Table of Contents
Fetching ...

3D Gaussian and Diffusion-Based Gaze Redirection

Abiram Panchalingam, Indu Bodala, Stuart Middleton

TL;DR

DiTGaze tackles high-fidelity, continuous gaze redirection for augmented training data by integrating a Latent Diffusion Transformer (DiT) renderer into a two-stream 3D Gaussian Splatting framework, augmented with a weak gaze interpolation strategy and an orthogonality loss to disentangle gaze, pose, and expression. It achieves state-of-the-art gaze fidelity and identity preservation on ETH-XGaze and generalizes well across ColumbiaGaze, MPIIFaceGaze, and GazeCapture, reducing gaze error and improving perceptual metrics. The key contributions are (1) adopting a Latent Diffusion Transformer for high-quality rendering in 3DGS, (2) a Weak Gaze Interpolation scheme to learn a smooth gaze manifold, and (3) an Orthogonality Constraint Loss that enforces disentanglement between control factors. This work enables more realistic synthetic training data for gaze estimators and demonstrates the practical potential of combining diffusion-based rendering with 3D-aware avatar models, while acknowledging computational costs and pose stability trade-offs.

Abstract

High-fidelity gaze redirection is critical for generating augmented data to improve the generalization of gaze estimators. 3D Gaussian Splatting (3DGS) models like GazeGaussian represent the state-of-the-art but can struggle with rendering subtle, continuous gaze shifts. In this paper, we propose DiT-Gaze, a framework that enhances 3D gaze redirection models using a novel combination of Diffusion Transformer (DiT), weak supervision across gaze angles, and an orthogonality constraint loss. DiT allows higher-fidelity image synthesis, while our weak supervision strategy using synthetically generated intermediate gaze angles provides a smooth manifold of gaze directions during training. The orthogonality constraint loss mathematically enforces the disentanglement of internal representations for gaze, head pose, and expression. Comprehensive experiments show that DiT-Gaze sets a new state-of-the-art in both perceptual quality and redirection accuracy, reducing the state-of-the-art gaze error by 4.1% to 6.353 degrees, providing a superior method for creating synthetic training data. Our code and models will be made available for the research community to benchmark against.

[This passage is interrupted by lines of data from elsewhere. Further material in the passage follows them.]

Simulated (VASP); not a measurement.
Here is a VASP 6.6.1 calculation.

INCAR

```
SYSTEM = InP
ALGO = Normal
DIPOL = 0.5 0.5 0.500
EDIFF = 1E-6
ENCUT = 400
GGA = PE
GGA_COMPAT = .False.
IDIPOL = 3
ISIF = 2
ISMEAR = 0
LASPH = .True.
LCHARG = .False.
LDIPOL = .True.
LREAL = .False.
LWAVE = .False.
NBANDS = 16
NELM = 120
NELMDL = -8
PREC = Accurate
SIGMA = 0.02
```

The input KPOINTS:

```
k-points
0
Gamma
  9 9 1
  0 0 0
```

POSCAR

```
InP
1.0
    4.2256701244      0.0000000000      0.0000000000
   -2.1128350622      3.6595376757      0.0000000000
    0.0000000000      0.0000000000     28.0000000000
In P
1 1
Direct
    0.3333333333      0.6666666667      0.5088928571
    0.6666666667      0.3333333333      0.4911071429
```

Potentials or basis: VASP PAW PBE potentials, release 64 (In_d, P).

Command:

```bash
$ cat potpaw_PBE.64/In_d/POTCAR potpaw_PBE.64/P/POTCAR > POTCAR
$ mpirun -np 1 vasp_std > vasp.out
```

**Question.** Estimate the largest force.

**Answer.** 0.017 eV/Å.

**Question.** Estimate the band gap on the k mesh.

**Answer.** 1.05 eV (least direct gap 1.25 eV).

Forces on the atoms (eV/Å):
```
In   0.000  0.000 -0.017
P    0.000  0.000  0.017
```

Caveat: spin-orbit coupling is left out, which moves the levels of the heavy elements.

3D Gaussian and Diffusion-Based Gaze Redirection

TL;DR

DiTGaze tackles high-fidelity, continuous gaze redirection for augmented training data by integrating a Latent Diffusion Transformer (DiT) renderer into a two-stream 3D Gaussian Splatting framework, augmented with a weak gaze interpolation strategy and an orthogonality loss to disentangle gaze, pose, and expression. It achieves state-of-the-art gaze fidelity and identity preservation on ETH-XGaze and generalizes well across ColumbiaGaze, MPIIFaceGaze, and GazeCapture, reducing gaze error and improving perceptual metrics. The key contributions are (1) adopting a Latent Diffusion Transformer for high-quality rendering in 3DGS, (2) a Weak Gaze Interpolation scheme to learn a smooth gaze manifold, and (3) an Orthogonality Constraint Loss that enforces disentanglement between control factors. This work enables more realistic synthetic training data for gaze estimators and demonstrates the practical potential of combining diffusion-based rendering with 3D-aware avatar models, while acknowledging computational costs and pose stability trade-offs.

Abstract

High-fidelity gaze redirection is critical for generating augmented data to improve the generalization of gaze estimators. 3D Gaussian Splatting (3DGS) models like GazeGaussian represent the state-of-the-art but can struggle with rendering subtle, continuous gaze shifts. In this paper, we propose DiT-Gaze, a framework that enhances 3D gaze redirection models using a novel combination of Diffusion Transformer (DiT), weak supervision across gaze angles, and an orthogonality constraint loss. DiT allows higher-fidelity image synthesis, while our weak supervision strategy using synthetically generated intermediate gaze angles provides a smooth manifold of gaze directions during training. The orthogonality constraint loss mathematically enforces the disentanglement of internal representations for gaze, head pose, and expression. Comprehensive experiments show that DiT-Gaze sets a new state-of-the-art in both perceptual quality and redirection accuracy, reducing the state-of-the-art gaze error by 4.1% to 6.353 degrees, providing a superior method for creating synthetic training data. Our code and models will be made available for the research community to benchmark against.

Paper Structure

This paper contains 19 sections, 15 equations, 3 figures, 4 tables.

Figures (3)

  • Figure 1: Gaze redirection: Given an input image and target gaze, DiTGaze utilizes a 3DGS model and a DiT renderer to generate high-fidelity head images with accurate gaze redirection.
  • Figure 2: Pipeline of DiTGaze. We initialize face and eye Gaussians from a pre-trained neutral mesh. The Intermediate Gaze Sampler (Ours) generates inputs for the Eye Rotation Field ($\Delta q$), while pose and expression codes drive the Face Deform Field ($\Delta x$). To ensure disentanglement, our Orthogonality Loss ($L_{\text{Ortho}}$) is applied to both fields. The resulting Gaussians are splatted into feature maps, concatenated, and fed into our Latent DiT Renderer (Ours), which uses AdaLN conditioning to synthesize the final image.
  • Figure 3: Within-dataset visualization: Head images are generated from the ETH-XGaze test set comparing DiTGaze (Ours) against GazeNeRF and GazeGaussian. Baseline results are reproduced directly from GazeGaussian's publication. Our DiT-based model not only preserves identity and matches the target gaze, but also generates superior, high-fidelity facial details, such as individual strands of hair. In contrast, GazeNeRF suffers from significant identity loss and blur, while the GazeGaussian baseline produces softer, less realistic textures.